In retrospect I was overly influenced by the spectre of re-sale. While one cannot ignore this piece of the design puzzle it should not have an overly prominent position in the matrix. In fact a smaller house would open up a larger portion of the market.

You live and learn.

Landscape. Looking back, I would have saved myself a lot of trouble, time, and money by planting grass when the finish grading was done. The city required me (as well as good erosion control practice) to cover all the barren ground so I put down mulch. When I turned my back the exotic invasive plant community made itself at home and I recently had to rip it all out and seed and straw.

There are certainly better things to do with one’s free time than pull out privet bushes! Banging your head against a wall comes to mind as pulling privet is even less enjoyable.

I know grass is not ideal but it does buy one some time to install a native, edible, and bird friendly landscape. If you mow with a battery powered weed eater as I do and if your house is powered by a pv array (as mine will be come July!) some of the energy and pollution concerns are addressed.

By the way, Black and Deckers 40 volt battery powered weed eater is pretty cool. With the two batteries one can weed whack for over an hour at full power. I don’t know about you but 60 minutes of steep slope weed whacking is quite enough, thank you.

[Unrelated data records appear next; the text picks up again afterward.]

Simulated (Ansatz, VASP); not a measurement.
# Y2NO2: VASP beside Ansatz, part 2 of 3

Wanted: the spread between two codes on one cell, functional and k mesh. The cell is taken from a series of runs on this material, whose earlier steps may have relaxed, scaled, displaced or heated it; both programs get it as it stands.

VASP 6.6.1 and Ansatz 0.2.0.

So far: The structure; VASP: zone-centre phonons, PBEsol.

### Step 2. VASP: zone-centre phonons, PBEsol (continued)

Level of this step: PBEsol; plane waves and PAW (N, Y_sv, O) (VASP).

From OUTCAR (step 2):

I’m off topic here but I have pledged to purchase no more internal combustion engines, especially the dreaded two stroke variety. They pollute, smell terrible, are hard to start, and generally involve spilling gas/oil mix on your pants when you fill it. Let’s pray Elon Musk changes the battery market as he has pledged  and a lot of better options are going to pop up. If we power our devices, cars, and tools with a pv array things will start looking up, carbon-wise.

Nosiryee, the next vehicle I will buy will a plug-in; I love the Volt but don’t presently have the requisite pesos.

I did, however, install an 220 volt charger for this inevitability. I even got a GreenBuilt point for this.

Mistakes and missed opportunities are life’s evolutionary learning impetus. If you’re not learning, you’re not living so the adage of “Fail Faster” is certainly appropriate for green builders and designers.

If the culture and the species never made mistakes we’d still be banging rocks together hoping someone would invent dentistry and discover alcohol.